Learning without labels

Reducing supervision in training, inference, and evaluation of deep neural networks

Alessandro Conti¹

Abstract

This thesis investigates how the reliance on supervision can be reduced at each stage of the deep learning pipeline — training, inference, and evaluation. At training, CluP and DALL-V adapt pre-trained models to new visual domains using only unlabeled target data. At inference, the thesis formalizes Vocabulary-free Image Classification and Semantic Segmentation, addressing both with CaSED through open retrieval from a vision-language database, and characterizes Large Multimodal Models (LMMs) in fully open-world settings. At evaluation, APEx automates LMM benchmarking end-to-end — from a natural language research question to a synthesized report, without any ground-truth labels.

¹ University of Trento

PDF

01 Unsupervised training / 訓

Fine-tuning typically requires labeled examples in the target domain, but this assumption breaks down when data is scarce, private, or subject to distributional shift. The thesis focuses on Source-Free Unsupervised Domain Adaptation (SFUDA), where only a pre-trained source model and unlabeled target data are available — no source samples, no target labels.

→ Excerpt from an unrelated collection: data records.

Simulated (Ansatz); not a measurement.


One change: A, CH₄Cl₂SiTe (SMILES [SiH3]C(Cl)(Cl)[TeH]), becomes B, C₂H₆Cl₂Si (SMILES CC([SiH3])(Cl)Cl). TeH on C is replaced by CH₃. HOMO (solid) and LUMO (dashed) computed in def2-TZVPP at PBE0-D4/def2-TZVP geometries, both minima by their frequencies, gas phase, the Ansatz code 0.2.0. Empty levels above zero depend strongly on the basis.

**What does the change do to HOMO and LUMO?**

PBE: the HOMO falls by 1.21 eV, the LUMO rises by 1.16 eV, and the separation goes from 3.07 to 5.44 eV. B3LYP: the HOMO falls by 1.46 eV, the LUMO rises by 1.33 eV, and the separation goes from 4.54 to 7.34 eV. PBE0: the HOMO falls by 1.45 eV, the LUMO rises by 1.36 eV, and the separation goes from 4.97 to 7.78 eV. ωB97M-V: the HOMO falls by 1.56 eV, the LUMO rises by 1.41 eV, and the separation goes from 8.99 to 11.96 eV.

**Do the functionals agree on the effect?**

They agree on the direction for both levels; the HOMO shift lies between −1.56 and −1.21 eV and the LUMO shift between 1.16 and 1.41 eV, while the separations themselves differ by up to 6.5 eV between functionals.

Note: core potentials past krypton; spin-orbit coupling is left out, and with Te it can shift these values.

CluP (BMVC 2022) addresses SFUDA for Facial Expression Recognition. It uses self-supervised pre-training to warm up the target feature extractor, then applies a cluster-level pseudo-labeling strategy that accounts for in-cluster statistics to produce a reliable training signal. CluP is validated across four adaptation scenarios and achieves performance comparable to standard UDA methods that have direct access to source data, despite never observing any source samples at adaptation time.

DALL-V (ICCV 2023) tackles video-based SFUDA by exploiting Vision Language Models as a source of web-supervised world knowledge that proves surprisingly robust to domain shift. A lightweight, adapter-based student network distills the VLM’s world prior alongside predictions from the source model, requiring only a minimal number of learnable parameters. DALL-V achieves significant improvements over prior video-based SFUDA methods on standard benchmarks.

02 Unsupervised inference / 推

Standard vision models require the full output vocabulary to be specified at training time. This thesis removes that constraint, reformulating both image classification and semantic segmentation as open-ended retrieval problems.

Vocabulary-free Image Classification (VIC) (NeurIPS 2023) formalizes the task of classifying images without a predefined label set, operating directly in an unconstrained, language-induced semantic space. The thesis introduces CaSED (Category Search from External Databases), which retrieves captions from a large vision-language database, extracts candidate categories via text parsing, and scores each candidate through image-to-text and text-to-text similarity against the captions centroid. CaSED operates in a fully training-free manner and establishes strong baselines across ten classification benchmarks.

Vocabulary-free Semantic Segmentation (VSS) (TPAMI 2026) extends the VIC formulation to pixel-level labeling. Three strategies adapt CaSED to segmentation: (i) a class-agnostic segmenter followed by per-region CaSED classification, (ii) an image-specific vocabulary generated by CaSED for an open-vocabulary segmentation model, and (iii) DenseCaSED, which applies CaSED at multiple scales and aggregates predictions into a full segmentation mask — without any model ever trained for semantic segmentation.

Open-world classification with LMMs (ICCV 2025) evaluates 13 Large Multimodal Models across 10 benchmarks in a fully open-world setting, where models are queried with natural language prompts rather than fixed label sets. The study establishes an evaluation protocol and introduces metrics to assess semantic alignment between predicted and ground-truth concepts. It categorizes model errors into four types along correctness and specificity axes, revealing systematic failure modes related to granularity. Tailored prompting strategies and chain-of-thought reasoning are shown to partially mitigate these issues.

03 Unsupervised evaluation / 評

Traditional evaluation relies on fixed benchmarks with manually annotated labels. As models become more capable and generalist, this paradigm becomes increasingly inadequate. The thesis pushes toward a fully annotation-free evaluation loop.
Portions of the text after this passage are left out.